Deborah Saunt, Tom Greenall (DSDHA) – Why Architecture Must Never Stand Still

Lecture date: 2014-11-20

DSDHA’s Studio is founded on a persistent search for new forms of beauty through active design, research and agency. As a practice, their projects span from macro-scaled urban strategies and infrastructure studies, such as the redesign of area of Camden’s West End in which the AA sits (between Tottenham Court Road, Gower Street, Warren Street and Shaftesbury Avenue) though to highly acclaimed individual crafted buildings which celebrate the act of making and materiality within architecture, such as Alex Monroe’s Studio in Snowsfields, London or their new Covert House – an uncompromisingly radical concrete cottage within a historic conservation area. These projects have evolved through a unique design methodology that deploys tactics developed through 15 years of parallel research in academia and on the ground, and which have been widely recognised as ground-breaking.

The lecture will focus on research carried out within the Studio, and as part of Deborah Saunt’s recently PhD at RMIT Europe, revealing not only the qualities and preoccupations found within the projects which engage with nature and contemporary conditions but also how architects must invariably demonstrate agency within the practice of architecture so that they insert themselves into the project, create impulses that propel the progress of design forward.

DSDHA is a design and research studio based in London, whose works spans across the boundaries between architecture, landscape and urbanism. DSDHA is best known for its innovative approach to urbanism, sustainability and public engagement. Their projects have been recognised with 12 RIBA Awards in the last decade, and they have twice been nominated for the European Uniion Mies Van Der Rohe Prize for Contemporary Architecture.

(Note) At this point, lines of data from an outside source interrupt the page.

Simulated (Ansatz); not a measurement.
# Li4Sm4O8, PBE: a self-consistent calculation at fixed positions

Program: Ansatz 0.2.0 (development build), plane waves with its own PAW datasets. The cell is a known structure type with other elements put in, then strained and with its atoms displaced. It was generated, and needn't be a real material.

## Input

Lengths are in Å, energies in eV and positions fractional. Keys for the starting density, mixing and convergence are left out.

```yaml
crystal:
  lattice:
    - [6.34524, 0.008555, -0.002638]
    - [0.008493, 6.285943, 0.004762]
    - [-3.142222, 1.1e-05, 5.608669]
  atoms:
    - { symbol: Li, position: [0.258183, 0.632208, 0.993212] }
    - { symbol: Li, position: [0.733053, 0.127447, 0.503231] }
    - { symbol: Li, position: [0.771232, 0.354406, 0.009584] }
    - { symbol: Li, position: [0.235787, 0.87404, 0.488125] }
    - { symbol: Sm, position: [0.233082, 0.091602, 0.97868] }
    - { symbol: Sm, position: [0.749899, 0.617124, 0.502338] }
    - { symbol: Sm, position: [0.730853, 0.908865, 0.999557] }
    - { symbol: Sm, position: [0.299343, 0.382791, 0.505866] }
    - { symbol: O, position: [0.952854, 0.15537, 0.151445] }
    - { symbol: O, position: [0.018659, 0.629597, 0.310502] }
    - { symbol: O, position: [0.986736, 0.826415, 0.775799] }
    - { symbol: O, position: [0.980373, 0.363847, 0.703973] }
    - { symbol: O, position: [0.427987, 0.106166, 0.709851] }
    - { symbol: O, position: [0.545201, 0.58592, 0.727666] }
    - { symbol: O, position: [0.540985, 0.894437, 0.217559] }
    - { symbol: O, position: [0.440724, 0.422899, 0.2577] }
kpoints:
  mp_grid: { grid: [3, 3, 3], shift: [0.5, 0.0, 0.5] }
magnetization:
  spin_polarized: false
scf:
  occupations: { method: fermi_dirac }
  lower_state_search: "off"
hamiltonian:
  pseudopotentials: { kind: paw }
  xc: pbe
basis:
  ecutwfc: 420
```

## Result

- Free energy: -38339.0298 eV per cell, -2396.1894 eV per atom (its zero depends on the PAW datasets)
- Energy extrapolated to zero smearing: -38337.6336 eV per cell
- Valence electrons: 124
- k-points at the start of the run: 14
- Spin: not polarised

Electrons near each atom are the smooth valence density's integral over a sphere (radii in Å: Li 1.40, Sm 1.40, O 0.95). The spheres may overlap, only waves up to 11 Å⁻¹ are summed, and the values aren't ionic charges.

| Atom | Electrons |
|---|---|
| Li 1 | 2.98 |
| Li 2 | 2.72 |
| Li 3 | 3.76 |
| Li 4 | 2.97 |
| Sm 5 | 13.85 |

Recent projects range from a gateway building for London’s Olympic Village, a flagship store in the West End and a new studio for writer and artist Edmund de Waal. In addition, DSDHA has been involved in significant urban design proposals including the redesign of Tottenham Court Road in London’s West End, improvements to the public realm between The Albert Memorial and The Royal Albert Hall, as well as urban regeneration projects for Waterloo and Vauxhall Pleasure Gardens.

Deborah and David Hill also lead the studio’s urban research, regularly writing and broadcasting on architecture, and have taught widely including at the AA, EPFL (Lausanne), University of Cambridge, RCA and currently The Cass School of Architecture.